I am investigating some things for work where we have to prove the value of Kafka and KSQL as part of a POC. We are working on simple game events where a player can make a play and the game engine either assigns them points (considered a win) or they get nothing (considered a loss). One of our requirements is to prove the feasibility of KSQL on consecutive losses or wins. For the purposes of this question, I will focus on consecutive losses.
We have two tables, one for wins and one for losses that run against the same stream of game events.

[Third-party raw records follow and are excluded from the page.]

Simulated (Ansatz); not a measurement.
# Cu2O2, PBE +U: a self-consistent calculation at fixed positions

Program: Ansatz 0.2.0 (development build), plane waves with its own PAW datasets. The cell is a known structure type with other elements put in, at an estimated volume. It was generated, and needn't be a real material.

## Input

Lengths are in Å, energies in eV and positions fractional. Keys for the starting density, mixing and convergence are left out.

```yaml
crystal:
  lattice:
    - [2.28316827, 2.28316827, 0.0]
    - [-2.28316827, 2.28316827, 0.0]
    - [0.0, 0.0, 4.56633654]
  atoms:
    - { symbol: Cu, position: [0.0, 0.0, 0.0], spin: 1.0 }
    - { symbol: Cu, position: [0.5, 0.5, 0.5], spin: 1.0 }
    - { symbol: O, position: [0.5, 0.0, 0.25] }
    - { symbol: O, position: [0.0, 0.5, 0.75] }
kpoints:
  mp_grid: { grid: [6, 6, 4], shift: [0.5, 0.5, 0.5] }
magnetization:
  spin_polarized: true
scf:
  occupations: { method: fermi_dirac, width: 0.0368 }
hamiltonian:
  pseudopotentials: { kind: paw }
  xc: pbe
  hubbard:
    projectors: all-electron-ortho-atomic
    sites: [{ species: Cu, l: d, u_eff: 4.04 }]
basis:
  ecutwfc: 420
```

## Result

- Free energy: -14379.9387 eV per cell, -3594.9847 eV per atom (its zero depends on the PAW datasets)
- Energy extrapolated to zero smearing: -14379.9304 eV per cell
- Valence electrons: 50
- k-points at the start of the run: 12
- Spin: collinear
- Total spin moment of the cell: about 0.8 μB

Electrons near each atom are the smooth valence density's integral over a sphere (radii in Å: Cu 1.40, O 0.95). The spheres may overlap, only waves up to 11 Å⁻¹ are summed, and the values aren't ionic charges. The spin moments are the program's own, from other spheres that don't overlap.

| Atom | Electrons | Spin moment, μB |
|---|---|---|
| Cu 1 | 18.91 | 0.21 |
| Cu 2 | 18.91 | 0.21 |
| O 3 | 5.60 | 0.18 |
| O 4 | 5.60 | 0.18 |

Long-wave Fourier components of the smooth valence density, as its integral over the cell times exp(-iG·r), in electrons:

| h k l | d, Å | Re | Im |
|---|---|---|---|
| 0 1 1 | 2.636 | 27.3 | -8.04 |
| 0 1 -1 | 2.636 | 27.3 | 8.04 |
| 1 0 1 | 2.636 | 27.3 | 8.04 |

The wins DDL is as follows:
CREATE TABLE TABLE__GAME_EVENTS__WINS AS
SELECT userId,
gameName,
COUNT(*) AS totalWins
FROM STREAM__GAME_EVENTS
WINDOW TUMBLING (SIZE 30 MINUTES)
WHERE pointsAllocated > 0
GROUP BY userId,
gameName;
The losses DDL is as follows:
CREATE TABLE TABLE__GAME_EVENTS__LOSSES AS
SELECT userId,
gameName,
COUNT(*) AS totalLosses
FROM STREAM__GAME_EVENTS
WINDOW TUMBLING (SIZE 30 MINUTES)
WHERE pointsAllocated = 0
GROUP BY userId,
gameName;
In order to achieve consecutive losses in the 30 minute window period, our current approach is to JOIN
the WINS
table onto the LOSSES
table and only fire when there is nothing in the WINS
table and something in the LOSSES
table.
To do that, we have the following code:
SELECT losses.userId,
losses.gameName,
losses.totalLosses
FROM TABLE__GAME_EVENTS__LOSSES losses
JOIN TABLE__GAME_EVENTS__WINS wins
ON wins.userId = losses.userId
AND wins.gameName = losses.gameName
WHERE losses.totalLosses >= 1
AND wins.totalWins = 0;
When I try to execute that code I get the following error:
io.confluent.ksql.parser.tree.LogicalBinaryExpression cannot be cast to io.confluent.ksql.parser.tree.ComparisonExpression
Initially I thought it was to do with the WHERE
clause but after looking at Hojjat's answer to a similar question, it appears to be that the issue has to do with the AND
statement in the JOIN
.
When I ran DESCRIBE EXTENDED
on both tables I get the following (same for both):
ksql> DESCRIBE EXTENDED TABLE__GAME_EVENTS__WINS;
Name : TABLE__GAME_EVENTS__WINS
Type : TABLE
Key field : KSQL_INTERNAL_COL_0|+|KSQL_INTERNAL_COL_1
Key format : STRING
Timestamp field : Not set - using <ROWTIME>
Value format : JSON
Kafka topic : TABLE__GAME_EVENTS__WINS (partitions: 4, replication: 1)
Field | Type
---------------------------------------
ROWTIME | BIGINT (system)
ROWKEY | VARCHAR(STRING) (system)
USERID | INTEGER
GAMENAME | VARCHAR(STRING)
TOTALWINS | BIGINT
---------------------------------------
Given that COL_0
- userId
and COL_1
- gameName
are the key fields on both tables, it seems logical that they have to be included in the JOIN
. Is it possible to get around this or is it currently not possible to JOIN
on multiple columns?